Simon Hardy-Francis notifications@github.com writes:

Questions:

  • The best PPS above is 3.7M. Is there anything I can tweak with af_xdp_user.c or the environment to get better PPS results?

  • Should veth be considered faster than hardware NICs or might a hardware NIC (with equivalent single receive queue) be faster? And why?

XDP gets its high performance by bypassing the networking stack. But when you're using veths, things go through the stack anyway, so you're not really getting the benefits. So I'm not sure how much sense it makes to benchmark this...

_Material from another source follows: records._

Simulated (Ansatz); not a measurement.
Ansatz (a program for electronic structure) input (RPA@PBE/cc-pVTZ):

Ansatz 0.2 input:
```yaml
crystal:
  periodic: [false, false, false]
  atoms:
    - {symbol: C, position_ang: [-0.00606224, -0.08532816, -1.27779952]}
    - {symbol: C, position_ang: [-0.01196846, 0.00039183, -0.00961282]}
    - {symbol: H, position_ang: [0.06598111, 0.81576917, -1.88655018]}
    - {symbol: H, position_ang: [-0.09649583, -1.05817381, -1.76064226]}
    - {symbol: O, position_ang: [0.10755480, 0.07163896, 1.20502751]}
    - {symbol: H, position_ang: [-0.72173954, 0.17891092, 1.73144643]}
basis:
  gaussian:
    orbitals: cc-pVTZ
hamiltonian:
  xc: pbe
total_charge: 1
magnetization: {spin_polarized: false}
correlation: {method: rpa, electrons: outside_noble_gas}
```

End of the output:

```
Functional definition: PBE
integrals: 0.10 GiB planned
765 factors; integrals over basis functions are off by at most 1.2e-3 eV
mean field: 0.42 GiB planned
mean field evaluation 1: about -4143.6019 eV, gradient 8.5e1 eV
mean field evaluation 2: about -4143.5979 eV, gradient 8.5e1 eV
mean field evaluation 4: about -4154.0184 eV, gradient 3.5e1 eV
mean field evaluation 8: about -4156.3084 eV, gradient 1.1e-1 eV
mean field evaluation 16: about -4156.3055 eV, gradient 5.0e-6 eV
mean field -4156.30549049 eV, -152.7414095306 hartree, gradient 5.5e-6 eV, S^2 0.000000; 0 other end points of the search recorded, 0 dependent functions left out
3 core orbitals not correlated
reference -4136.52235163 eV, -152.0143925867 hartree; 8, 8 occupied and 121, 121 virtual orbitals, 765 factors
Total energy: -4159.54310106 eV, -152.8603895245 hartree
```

  • Why would using poll not result in 100% CPU usage for af_xdp_user regardless of how many udpsender threads are used?
  • Why would using poll with two senders halve CPU usage for af_xdp_user while increasing PPS? This seems counter-intuitive, or?

IDK, scheduling issues?

  • According to the above results, it seems that when testing performance with veth then skb mode is much faster than native mode, and auto mode chooses native mode. Why is skb mode faster? And if veth is the reason, couldn't auto mode somehow detect that you choose skb?

'auto' just means 'try native mode, and if it fails fall-back to skb-mode'. Since veth always builds skbs anyway, 'native' mode just adds overhead (unless the packet was redirected from a physical nic). But that's a specific 'feature' of veth, so not generally applicable...